In my humble opinion, we should now have reached peak oil. So it is high time to close this critical chapter in the history of international oil industry and bid the mighty peak farewell.
We are not good at recognizing distant threats even if their probability is 100%. Society ignoring [peak oil] is like the people of Pompeii ignoring the rumblings below Vesuvius.
We can evade reality, but we cannot evade the consequences of evading reality
On good days, I can see the inherent goodness in people, and that human beings have a high capacity to learn and adapt. But things like the environment, nuclear weapons and ideas like peak oil - if you think about them too much, they can really freak you out.
The number of children is not growing any longer in the world. We are still debating peak oil, but we have definitely reached peak child.

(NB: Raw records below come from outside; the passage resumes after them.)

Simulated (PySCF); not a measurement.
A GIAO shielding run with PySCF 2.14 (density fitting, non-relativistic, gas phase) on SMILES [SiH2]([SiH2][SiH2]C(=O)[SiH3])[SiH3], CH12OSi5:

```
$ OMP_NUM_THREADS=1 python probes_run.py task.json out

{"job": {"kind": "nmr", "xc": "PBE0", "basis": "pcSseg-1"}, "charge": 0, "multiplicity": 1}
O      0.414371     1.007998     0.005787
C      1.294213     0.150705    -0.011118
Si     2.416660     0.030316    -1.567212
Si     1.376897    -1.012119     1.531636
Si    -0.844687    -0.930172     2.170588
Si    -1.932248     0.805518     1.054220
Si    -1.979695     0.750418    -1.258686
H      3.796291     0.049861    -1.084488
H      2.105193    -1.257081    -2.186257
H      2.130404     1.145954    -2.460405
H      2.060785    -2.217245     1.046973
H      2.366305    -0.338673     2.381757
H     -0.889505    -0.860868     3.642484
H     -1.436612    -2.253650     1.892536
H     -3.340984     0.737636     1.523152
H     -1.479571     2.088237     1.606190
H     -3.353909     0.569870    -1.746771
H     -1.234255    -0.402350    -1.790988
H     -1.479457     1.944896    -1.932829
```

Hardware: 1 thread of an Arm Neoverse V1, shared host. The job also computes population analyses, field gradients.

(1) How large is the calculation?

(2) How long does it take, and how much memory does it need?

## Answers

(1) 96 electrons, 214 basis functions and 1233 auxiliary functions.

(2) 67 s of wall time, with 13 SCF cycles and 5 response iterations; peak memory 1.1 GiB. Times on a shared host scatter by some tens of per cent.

Surveying the available alternative energy sources for criteria such as energy density, environmental impacts, reliance on depleting raw materials, intermittency versus constancy of supply, and the percentage of energy returned on the energy invested in energy production, none currently appears capable of perpetuating this kind of society.
Oil depletion and climate change will create an entirely new context in which political struggles will be played out. Within that context, it is not just freedom, democracy, and equality that are at stake, but the survival of billions of humans and of whole ecosystems.
The real problem is that we use too much oil. It's that simple and that difficult. If we truly want to reduce our vulnerability to high prices, the best way to do so is to reduce consumption.
The idea that we industrialized humans are immune to the natural laws that have restrained growth in other species-and humans in past social regimes-is to me so self-servingly blind as to be morally reprehensible.
Saudi Arabian oil production is at or very near its peak sustainable volume (if it did not, in fact peak almost 25 years ago), and is likely to go into decline in the very foreseeable future. There is only a small probability that Saudi Arabia will ever deliver the quantities of petroleum that are assigned to it in all the major forecasts of world oil production and consumption.
Until you change the way money works, you change nothing.
We've run out of good projects. This is not a money issue... If these oil companies had fantastic projects, they'd be out there [developing new fields].
Through our inattention, we have wasted the years that we might have used to prepare for lessened oil supplies. The next ten years are critical.
[The report 'World Energy Outlook 2006'] reveals that the energy future we are facing today, based on projections of current trends, is dirty, insecure and expensive.
...More important than the deficit, more important then healthcare-more important than anything-we have got to do something about our energy strategy. Because if we permit the climate to continue to warm at an unsustainable rate, and if we keep on doing what we're doing until we're out of oil and we haven't made the transition, then it's inconceivable to me that our children and grandchildren will be able to maintain the American way of life and that the world won't be much fuller of resource-based wars of all kinds.
Here in the United States we're now consuming about three gallons of petroleum per person per day. That's twenty pounds of oil per person per day. We only consume about four pounds of oxygen per person per day. We're consuming five times more oil each day, here in the United States than we are oxygen. We've become the oil tribe.
There are many disturbing news. We believe that the production of conventional petroleum reached peak oil already in 2006. The oil fields in the North Sea and the US are collapsing ... time is running out.
A significant number of petroleum geologists believe that we will reach the global maximum of petroleum extraction within this decade or that we have already reached it. Peak Oil happened in 1970 in America, when over half of our oil that we gained from the soil was exhausted ... This is very disturbing, regardless of global warming.
Peak oil: The over-populated UK's ability to feed and supply itself for our privileged lifestyle requires the land and resources of other nations. Against a background of depleting oil resources, this is a dangerous strategy
Bridges are burning all around us; bridges to responses that might have mitigated the already brutal (and just beginning) ravages of Peak Oil; bridges to reduce the likelihood of war and famine; bridges to avoid our selectively chosen suicide; bridges to change at least a part of energy infrastructure and consumption; bridges to becoming something better than we are or have been; bridges to non-violence. Those bridges are effectively gone.